South Korea Q1 GDP grows 1.8% QoQ, beats advance estimate
In brief
- South Korea Q1 GDP grew 1.8% QoQ, beating 1.7% advance estimate
- Year-over-year growth reached 3.8%, exceeding 3.6% forecast
- Semiconductor exports climbed 5.9%, facilities investment surged 6.6%
- Private consumption remained cautious amid elevated borrowing costs
- Stronger growth may delay rate cuts, potentially strengthening Korean won
Growth Beats Expectations Across Multiple Metrics
South Korea's real GDP expanded 1.8% quarter-on-quarter in Q1 2026, according to the Bank of Korea's revised data. The quarterly figure exceeded forecasts, while year-over-year growth hit 3.8%, also surpassing the initial estimate of 3.6%. This performance stands in sharp contrast to Q4 2025, when the economy contracted 0.1%.
The rebound was driven by two main engines. Exports climbed 5.9%, propelled by global demand for semiconductors, while facilities investment surged 6.6%. These gains reflect South Korea's continued reliance on its semiconductor sector and capital-intensive industries to drive growth.
Consumption Remains Cautious
Not all components of growth showed strength. Private consumption was more muted, with households appearing cautious amid elevated borrowing costs and uncertainty about global trade conditions. This divergence—robust exports and investment paired with weak consumer spending—highlights the uneven nature of the recovery and suggests lingering headwinds for households navigating higher debt servicing costs.

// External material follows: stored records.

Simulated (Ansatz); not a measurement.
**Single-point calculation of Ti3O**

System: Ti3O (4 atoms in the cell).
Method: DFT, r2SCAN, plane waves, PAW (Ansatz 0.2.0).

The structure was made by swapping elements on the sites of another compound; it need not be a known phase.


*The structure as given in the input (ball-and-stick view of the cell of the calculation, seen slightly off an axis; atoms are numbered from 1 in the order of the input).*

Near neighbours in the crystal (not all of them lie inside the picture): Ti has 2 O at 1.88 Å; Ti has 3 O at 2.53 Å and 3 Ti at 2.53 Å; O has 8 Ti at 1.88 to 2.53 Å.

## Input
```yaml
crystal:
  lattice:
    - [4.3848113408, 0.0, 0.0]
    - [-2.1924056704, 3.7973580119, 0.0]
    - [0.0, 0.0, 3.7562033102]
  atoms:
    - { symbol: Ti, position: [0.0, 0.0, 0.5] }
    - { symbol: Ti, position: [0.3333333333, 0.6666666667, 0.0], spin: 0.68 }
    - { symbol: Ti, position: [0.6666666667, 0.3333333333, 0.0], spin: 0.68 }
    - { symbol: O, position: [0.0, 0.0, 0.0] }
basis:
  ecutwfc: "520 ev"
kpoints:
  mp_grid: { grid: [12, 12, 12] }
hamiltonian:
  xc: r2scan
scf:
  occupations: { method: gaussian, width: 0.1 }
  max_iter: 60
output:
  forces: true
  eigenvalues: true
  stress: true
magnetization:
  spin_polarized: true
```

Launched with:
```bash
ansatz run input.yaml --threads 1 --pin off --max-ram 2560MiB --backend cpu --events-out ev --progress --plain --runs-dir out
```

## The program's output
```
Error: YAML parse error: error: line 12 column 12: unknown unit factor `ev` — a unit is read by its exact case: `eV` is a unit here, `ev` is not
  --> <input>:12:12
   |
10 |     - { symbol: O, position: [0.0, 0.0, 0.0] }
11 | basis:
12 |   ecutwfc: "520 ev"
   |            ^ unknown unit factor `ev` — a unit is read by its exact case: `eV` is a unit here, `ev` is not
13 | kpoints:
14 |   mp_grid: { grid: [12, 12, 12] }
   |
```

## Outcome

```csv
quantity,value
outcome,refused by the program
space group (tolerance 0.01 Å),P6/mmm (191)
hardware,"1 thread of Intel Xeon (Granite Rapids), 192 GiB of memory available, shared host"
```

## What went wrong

Monetary Policy Implications
The stronger-than-expected performance carries weight for South Korea's central bank. Stronger-than-expected growth reduces the urgency for rate cuts, which could keep the Korean won relatively firm. With inflation concerns and robust quarterly expansion, the Bank of Korea may have less pressure to ease monetary conditions, a shift that could support the currency but may weigh on household borrowing relief in coming quarters.